Also, these solutions have sense only if your router has public IP. It is becoming rare these days because internet providers tend to share public IP between several users. Also, it's not rare they use devices and routing software that can full your WAN device that it's on public IP.
So, if you design some software that only use these methods to create direct connections you will have maybe in best case 10% users that can use it. That if you explicitly tell them they should enable particular protocol. This stands for all devices accessing internet generally. If your users are people behind home routers that play some multiplayer online game over the computer, most likely they will have UPnP enabled because at least some friend will help them configure it so maybe you will have 20% usability in this case.
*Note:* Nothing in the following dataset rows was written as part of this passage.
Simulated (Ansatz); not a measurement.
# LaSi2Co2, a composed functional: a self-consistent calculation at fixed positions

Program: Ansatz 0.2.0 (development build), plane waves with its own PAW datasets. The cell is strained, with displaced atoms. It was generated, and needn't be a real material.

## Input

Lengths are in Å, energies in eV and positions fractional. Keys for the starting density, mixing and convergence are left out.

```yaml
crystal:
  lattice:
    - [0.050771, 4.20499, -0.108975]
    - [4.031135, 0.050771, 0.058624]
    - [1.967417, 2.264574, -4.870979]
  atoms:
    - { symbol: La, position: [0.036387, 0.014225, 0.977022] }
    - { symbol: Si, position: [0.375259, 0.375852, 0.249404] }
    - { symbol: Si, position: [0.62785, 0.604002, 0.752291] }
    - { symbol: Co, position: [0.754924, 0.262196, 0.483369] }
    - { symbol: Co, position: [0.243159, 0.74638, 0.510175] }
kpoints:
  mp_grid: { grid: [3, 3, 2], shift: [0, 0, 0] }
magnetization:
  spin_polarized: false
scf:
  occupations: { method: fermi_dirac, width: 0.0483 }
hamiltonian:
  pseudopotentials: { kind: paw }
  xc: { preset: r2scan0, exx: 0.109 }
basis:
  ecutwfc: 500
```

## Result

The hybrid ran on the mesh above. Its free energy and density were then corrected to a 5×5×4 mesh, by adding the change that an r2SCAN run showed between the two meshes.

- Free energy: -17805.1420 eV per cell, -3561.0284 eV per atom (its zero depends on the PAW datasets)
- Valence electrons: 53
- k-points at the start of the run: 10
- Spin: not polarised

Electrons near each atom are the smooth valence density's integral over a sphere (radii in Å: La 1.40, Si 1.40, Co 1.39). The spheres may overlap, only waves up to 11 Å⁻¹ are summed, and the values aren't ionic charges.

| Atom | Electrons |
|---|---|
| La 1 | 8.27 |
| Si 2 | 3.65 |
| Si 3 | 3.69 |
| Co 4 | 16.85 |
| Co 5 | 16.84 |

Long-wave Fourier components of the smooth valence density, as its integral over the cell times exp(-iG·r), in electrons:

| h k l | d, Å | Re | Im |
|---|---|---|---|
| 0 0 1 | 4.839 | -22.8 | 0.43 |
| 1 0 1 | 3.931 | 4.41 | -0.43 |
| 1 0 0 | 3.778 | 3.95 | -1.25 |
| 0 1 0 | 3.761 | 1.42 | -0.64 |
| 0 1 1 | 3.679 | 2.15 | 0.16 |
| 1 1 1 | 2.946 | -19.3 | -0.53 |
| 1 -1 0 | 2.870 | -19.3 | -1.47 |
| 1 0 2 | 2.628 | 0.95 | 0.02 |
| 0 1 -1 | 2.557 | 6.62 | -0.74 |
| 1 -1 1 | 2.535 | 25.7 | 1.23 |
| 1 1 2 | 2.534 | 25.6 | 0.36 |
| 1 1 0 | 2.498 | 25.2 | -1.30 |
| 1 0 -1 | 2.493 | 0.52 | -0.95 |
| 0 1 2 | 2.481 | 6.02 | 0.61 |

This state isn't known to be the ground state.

Traversal using Intended NAT Table manipulation
So we see port mapping protocols can be used only in a small number of cases. What can we do now? We can cheat our NAT device to create the mapping by sending some packet to the remote client. Then instructing the remote client to send the packet that looks like response (matched source address and port) to us. If all ok and record in NAT mapping table are matched (like we are relay lucky then), the packet from the remote client will reach us. This would be an explanation of oldest known technique of NAT traversal using intended NAT table manipulation referred as "UDP Hole punching". Earlier, this technique was really usable and had a great success rate. TCP connection could be even created after using same ports and even TCP hole punch was fairly successful.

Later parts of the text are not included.